ABC News: End of shortwave radio service ‘could be life threatening’

(Source: ABC News via Richard Cuff)

An Indigenous ranger group in the Northern Territory says the ABC’s decision to end its shortwave radio service could be life threatening.

The ABC announced this week its three HF shortwave radio transmitters at Katherine, Tennant Creek and Roe Creek (Alice Springs), would be switched off on January 31, 2017.

ABC Radio will continue to broadcast on FM and AM bands, via the viewer access satellite television (VAST) service, streaming online and via the mobile phone application.

Mark Crocombe from the Thamarrurr Rangers, in the remote community of Wadeye, said the rangers spent days and sometimes weeks at a time away in the bush and out on sea patrols.

He said the group relied on the ABC’s shortwave radio for weather reports and emergency information.

“Otherwise you have to call back to the base on the HF radio to ask people [there], but then you can’t listen to the report yourself, you are relying on someone else’s second-hand report,” Mr Crocombe said.

Mr Crocombe said on previous bush trips he had received warnings of cyclones via the ABC’s shortwave service, without which he would not have had any notice.

“Sure, it is expensive to keep the shortwave radio service going, but during cyclones, for the bush camps and people on boats, that is their only way of getting the weather reports,” he said.

“It could be life threatening, if you are out and you don’t know a cyclone is coming.”

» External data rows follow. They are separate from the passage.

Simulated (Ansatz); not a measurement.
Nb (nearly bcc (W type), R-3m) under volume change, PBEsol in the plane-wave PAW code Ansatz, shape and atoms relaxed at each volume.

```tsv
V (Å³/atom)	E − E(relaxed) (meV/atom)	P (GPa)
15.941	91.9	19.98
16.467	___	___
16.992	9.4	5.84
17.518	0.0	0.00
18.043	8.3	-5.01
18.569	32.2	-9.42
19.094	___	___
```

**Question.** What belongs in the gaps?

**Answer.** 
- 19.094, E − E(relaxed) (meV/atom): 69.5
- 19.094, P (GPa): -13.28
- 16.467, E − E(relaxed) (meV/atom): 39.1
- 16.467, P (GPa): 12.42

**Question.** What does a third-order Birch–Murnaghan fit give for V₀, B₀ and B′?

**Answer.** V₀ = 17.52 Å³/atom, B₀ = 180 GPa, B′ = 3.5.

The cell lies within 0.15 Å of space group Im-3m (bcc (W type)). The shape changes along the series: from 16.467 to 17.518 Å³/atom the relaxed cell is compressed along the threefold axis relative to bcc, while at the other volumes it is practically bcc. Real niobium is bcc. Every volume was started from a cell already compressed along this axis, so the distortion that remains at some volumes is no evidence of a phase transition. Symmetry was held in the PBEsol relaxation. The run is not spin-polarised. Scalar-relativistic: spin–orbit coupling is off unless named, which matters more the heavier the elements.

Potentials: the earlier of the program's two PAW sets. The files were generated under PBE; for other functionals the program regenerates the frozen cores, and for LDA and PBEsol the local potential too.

Mr Crocombe said the VAST service did not work during cloudy weather, especially during monsoons and cyclones.

[…]

[Northern Territory Cattleman’s Association] President Tom Stockwell, who lives on Sunday Creek Station with no access to AM or FM radio or mobile phone coverage, said the ABC’s decision to focus on digital transmission ignored people in the bush.

“It affects a big area of Australia and it affects those people that are remote from other forms of communication that rely on radio network,” he said.

“The ABC argument that it’s a 100-year-old technology doesn’t stack up. Electricity is 100-years-old — is the ABC going to get rid of electricity as well?” […]

Click here to continue reading an the ABC News website.

5 thoughts on “ABC News: End of shortwave radio service ‘could be life threatening’

  1. Kire

    Comments by the Cattlemens association president, Tom Stockwell ring true to me regarding the actual amount of money saved, what is it? and, the fact that this money will actually just be reappropriated for other ABC projects, ie, more digital, computer infrastructure. Don’t added FM AM translator stations also use electricity/need maintenance?
    I know I’m just a country boy SWLer but it sounds like Australia has some country/bush folk as well.

    Reply
  2. Barry Sallade

    Two Words: Pirate Radio

    Europe/UK have left remote villages without a radio service with the closing of medium wave, longwave and shortwave services. Some of those places don’t even have internet service.

    Get a group together, pool your resources together and if you can’t do it legally (a shortwave station) then fire up a shortwave service of your own.

    Shaking my head at this one.

    Reply
  3. John

    The ABC has suffered heavy funding cuts and chose to target shortwave cutbacks on the misguided belief that such technology is outdated and not relevant.

    The government in Australia seems to forget that our nation has vast expanses of land with no ready access to wireless or digital content. The NBN (National Broadband) is a costly farce and has done nothing to make essential communications available where it’s needed.

    HF radio provides excellent coverage and is a medium that is still very much relevant today.